I see nothing clearly related in tar-1.27.1-7.fc21 changelog and docs. So it's 21, I think.
And I think Rawhide might be a good choice. The problem is not solved upstream.
Created attachment 1164880 [details] Patch rebased and updated to tar 1.29
Hi Marcus, is upstream aware of this patch?
Sorry, comment #39 is still up to date. But I am quite sure that I mentioned the URL to this bugzilla bug report, so combined with the linked bug-tar mail (again comment #39) upstream should be aware (cf comment #34 here). Anyway, I am using my patches on top of the redhat patches. For upstream, I need to test them on top of tar 1.29 and/or tar git master first. Anyway, I'll perpare a new posting to bug-tar this week. Comment #28 here is a good reason why this is wanted.

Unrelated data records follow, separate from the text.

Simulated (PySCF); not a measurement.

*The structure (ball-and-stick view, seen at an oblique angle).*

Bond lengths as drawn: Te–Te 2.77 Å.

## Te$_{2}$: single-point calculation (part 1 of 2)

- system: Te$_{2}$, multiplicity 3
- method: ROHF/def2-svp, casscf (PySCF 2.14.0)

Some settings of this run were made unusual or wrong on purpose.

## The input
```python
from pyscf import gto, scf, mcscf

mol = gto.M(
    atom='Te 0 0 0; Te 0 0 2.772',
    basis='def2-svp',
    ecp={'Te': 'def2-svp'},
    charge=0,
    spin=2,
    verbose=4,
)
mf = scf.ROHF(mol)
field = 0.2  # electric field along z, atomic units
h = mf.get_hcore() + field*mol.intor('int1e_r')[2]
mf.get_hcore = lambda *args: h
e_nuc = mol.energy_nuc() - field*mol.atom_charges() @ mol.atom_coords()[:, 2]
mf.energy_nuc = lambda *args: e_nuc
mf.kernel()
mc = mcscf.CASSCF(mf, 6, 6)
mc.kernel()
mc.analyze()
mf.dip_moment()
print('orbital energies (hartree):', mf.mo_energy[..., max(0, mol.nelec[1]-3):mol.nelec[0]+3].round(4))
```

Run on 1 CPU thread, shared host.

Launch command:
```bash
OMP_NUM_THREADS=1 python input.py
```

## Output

> Anyway, I am using my patches on top of the redhat patches. For upstream, I > need to test them on top of tar 1.29 and/or tar git master first. Thanks for the update. > Anyway, I'll perpare a new posting to bug-tar this week. Comment #28 here is > a good reason why this is wanted. Makes sense, I'm aware of those reasons. Binary form of capabilities might be subject of change of course.
According to the low priority of this request and as it did not bother any user for years, I am closing this tracker. If you think this issue should be handled and investigated, feel free to reopen it.
Does it mean that tar will not support saving and restoring file capabilities? Or is it related just with specific implementation (libcap)? There are another similar tickets, and it bothers users, I think bug #771926, bug #771134, bug #832494
Thank for your reply, we will try to communicate this with upstream ans see what we can do. Fro tracking reasons leaving this tracker open.
> Does it mean that tar will not support saving and restoring file capabilities? GNU tar supports storing and extracting capabilities, but it is not binary-safe. `tar -x -f <file> --xattrs-include='security.*` should do that, you _have to_ check _yourself_ that the extracted binary format is compatible with the system where you are extracting.